Stream: ideas

Topic: Encoders/Decoders


view this post on Zulip Kevin Gillette (Mar 14 2022 at 02:47):

Regarding Encoders/Decoders (as briefly mentioned in the #Abilities doc), is there thought about support for incremental operations, i.e. streaming to or from a file, connection, or "effect source/sink" ? It is regularly the case that buffering wire data in memory is problematic (decoding/decoding in terms of a string), since even with refcounting, there is a moment in which you pay the memory cost for both the wire data and the structured form, and processing gigabytes of data at a time is a realistic workload. Further, even if the data source can be trusted, it is unreasonable to read gigabytes of data you expect to be JSON, only to then attempt to decode and realize that the very first byte is "<" (as in XML, for example).

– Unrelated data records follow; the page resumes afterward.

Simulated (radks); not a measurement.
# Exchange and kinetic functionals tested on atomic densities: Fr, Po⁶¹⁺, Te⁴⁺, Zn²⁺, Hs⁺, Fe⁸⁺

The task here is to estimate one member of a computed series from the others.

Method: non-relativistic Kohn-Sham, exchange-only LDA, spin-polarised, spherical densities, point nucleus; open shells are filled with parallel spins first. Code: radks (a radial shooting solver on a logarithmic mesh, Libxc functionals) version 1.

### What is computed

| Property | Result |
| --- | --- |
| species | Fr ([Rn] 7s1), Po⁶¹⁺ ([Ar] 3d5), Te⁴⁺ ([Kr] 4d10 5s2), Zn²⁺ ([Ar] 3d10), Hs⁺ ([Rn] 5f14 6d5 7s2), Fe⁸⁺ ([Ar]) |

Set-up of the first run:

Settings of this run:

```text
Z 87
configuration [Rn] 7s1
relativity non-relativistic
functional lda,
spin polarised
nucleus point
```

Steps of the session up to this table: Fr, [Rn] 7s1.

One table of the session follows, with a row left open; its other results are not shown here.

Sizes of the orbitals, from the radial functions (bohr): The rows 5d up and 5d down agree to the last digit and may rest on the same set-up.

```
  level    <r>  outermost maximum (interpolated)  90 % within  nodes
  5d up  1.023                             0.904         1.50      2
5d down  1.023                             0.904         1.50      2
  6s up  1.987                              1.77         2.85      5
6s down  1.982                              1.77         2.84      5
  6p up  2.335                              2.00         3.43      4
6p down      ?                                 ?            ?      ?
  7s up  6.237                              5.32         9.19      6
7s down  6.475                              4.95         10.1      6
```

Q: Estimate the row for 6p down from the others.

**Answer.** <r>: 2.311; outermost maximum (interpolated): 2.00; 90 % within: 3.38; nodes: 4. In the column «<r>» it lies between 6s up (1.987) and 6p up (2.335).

Also relevant to this discussion is streaming encoders and decoders, such as for https://jsonlines.org/. If support is flexible enough, it'd be compelling, but niche to also allow encoding or decoding into a JSON array of objects (or equivalents in other formats) without needing to to buffer either the full wire data nor the list of records within Roc (essentially by handling/disposing of an envelope [the array] then processing internal data via streaming an element at a time).

The Go language, for example, does a pretty good job of making "readers" and "writers" consistently applicable to just about anything that looks like a byte-stream (files/stdio, sockets, memory buffers, gzip wrappers around any of the above, etc), and can encode to or from an arbitrary amount of data with only a ~4 KiB of overhead (a fixed buffer window for performance); generating on-the-fly tar.bz2 data containing gzip'd members sourced from incoming socket data we're sending the result back to is, for example, trivial to express and has negligible overhead regardless of the amount of data being streamed. What Go typically does not do well in this regard is separating compatibility/validation from the actual streaming (making sure the data can be encoded prior to sending the first byte, or can be decoded before receiving the first byte). It sounds like the Abilities approach in Roc will allow this determination to be made at compile time.

In any case, I'd normally consider this a platform consideration, but if Encoders/Decoders are to be included in the stdlib, this topic should be broached. While most situations will correctly consume or produce strings, without a consistent approach to handling byte-stream data (preferably via an abstraction, such as a per-datum callback), some needs will prove especially awkward to express, particularly in a platform independent way.

view this post on Zulip Richard Feldman (Mar 14 2022 at 03:16):

sounds interesting! I hadn't thought about it, but seems worth keeping in mind when getting into design specifics of those abilities (which I haven't yet gotten to)


Last updated: Jun 16 2026 at 16:19 UTC